Does anyone besides me remember back in the days when you wanted to take a picture you had to have film? Not only was film expensive, but having the film developed also cost a fair chunk of change. When you took a photo, it was often weeks before you got the pictures back. By then, assuming the pictures turned out not to be too blurry, too dark, too light, too close up, or too far away to see what you were trying to photograph, you often forgot what the pictures were supposed to be. I can remember having a partially used up roll of film in a camera for months before finally getting around to finishing the roll. In those days, one didn’t just simply take pictures of anything in order to use up the film. If you desperately needed the photos quickly, you could pay through the nose to have them developed at a one-hour shop.
Polaroid came out in 1948, even before my time. I remember our family having a Polaroid camera when I was growing up. It was exciting to be able to view the picture within a minute or two, although the pictures were often grainy and over or under developed depending on the expertise of the amateur photographer. Those pictures, likewise, had to be carefully planned. Due to expense, one didn’t just shoot through a roll of Polaroid film for the heck of it.

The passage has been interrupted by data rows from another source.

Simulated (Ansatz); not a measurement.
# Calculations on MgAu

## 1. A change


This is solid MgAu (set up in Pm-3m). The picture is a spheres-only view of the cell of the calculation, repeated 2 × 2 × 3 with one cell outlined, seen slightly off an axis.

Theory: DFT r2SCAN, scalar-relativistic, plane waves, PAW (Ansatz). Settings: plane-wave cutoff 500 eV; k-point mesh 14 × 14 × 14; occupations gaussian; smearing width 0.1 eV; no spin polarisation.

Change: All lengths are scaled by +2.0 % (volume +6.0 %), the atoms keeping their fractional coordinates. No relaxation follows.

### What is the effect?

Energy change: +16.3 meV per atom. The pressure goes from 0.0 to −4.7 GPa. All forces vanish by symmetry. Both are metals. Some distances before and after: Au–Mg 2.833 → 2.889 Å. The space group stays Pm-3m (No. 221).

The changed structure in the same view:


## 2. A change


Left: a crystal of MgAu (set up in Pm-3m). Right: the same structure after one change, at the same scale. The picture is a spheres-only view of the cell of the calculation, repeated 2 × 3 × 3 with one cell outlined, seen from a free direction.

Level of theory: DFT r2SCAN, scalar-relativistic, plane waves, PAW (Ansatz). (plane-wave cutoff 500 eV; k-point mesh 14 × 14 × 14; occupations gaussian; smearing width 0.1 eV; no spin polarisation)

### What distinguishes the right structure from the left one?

Today, whenever we are out somewhere and someone offers to take a picture of our family, my husband hands them his camera or cell phone and always says, “Take several. Digital’s cheap.” How far we have come since the days of having to load a camera, wind the film, and find a place to have the pictures developed. Now, you can take multiple pictures for free, choose the ones you like, crop them, edit them, and delete the rest. You can instantly share them on social media with all your friends and relatives. But, of course, I’m not telling you anything new.
If you’re like me, I suspect you receive at least one billion, thirty-two million, five-hundred and sixty-four unwanted pictures every day from social media contacts. After wading through this myriad of images, you might find three you actually wanted to see. You get pictures of what everybody had for dinner last night, every place all your contacts have been within the past twenty-four hours (like you really cared they were at Dollar General), every friend or relative they have hung out with since the day before, every picture they have down-loaded from the internet, and every cute (or not so cute) thing their children/grandchildren, or pets have done within the past twenty-four hours. Okay, I will admit I like the pet pictures.
People’s cell phones have become a handy device by which they can hold other people hostage while they scroll through their thousands of pictures in their photo gallery in order to find that one picture that you absolutely have to see. Of course they can never find it, while you wait twiddling your thumbs so you can murmur the appropriate comment and move on with your life.
Sometimes I really miss the good old days when people had to physically hand you an actual photograph in order to show it to you. Most people didn’t carry thousands of photos around with them. But good, bad, or otherwise, times have changed. Gone are the days since we handed Older Son a camera at the age of four because he insisted on taking pictures, too. Granted, there was no film in it, but it made him happy.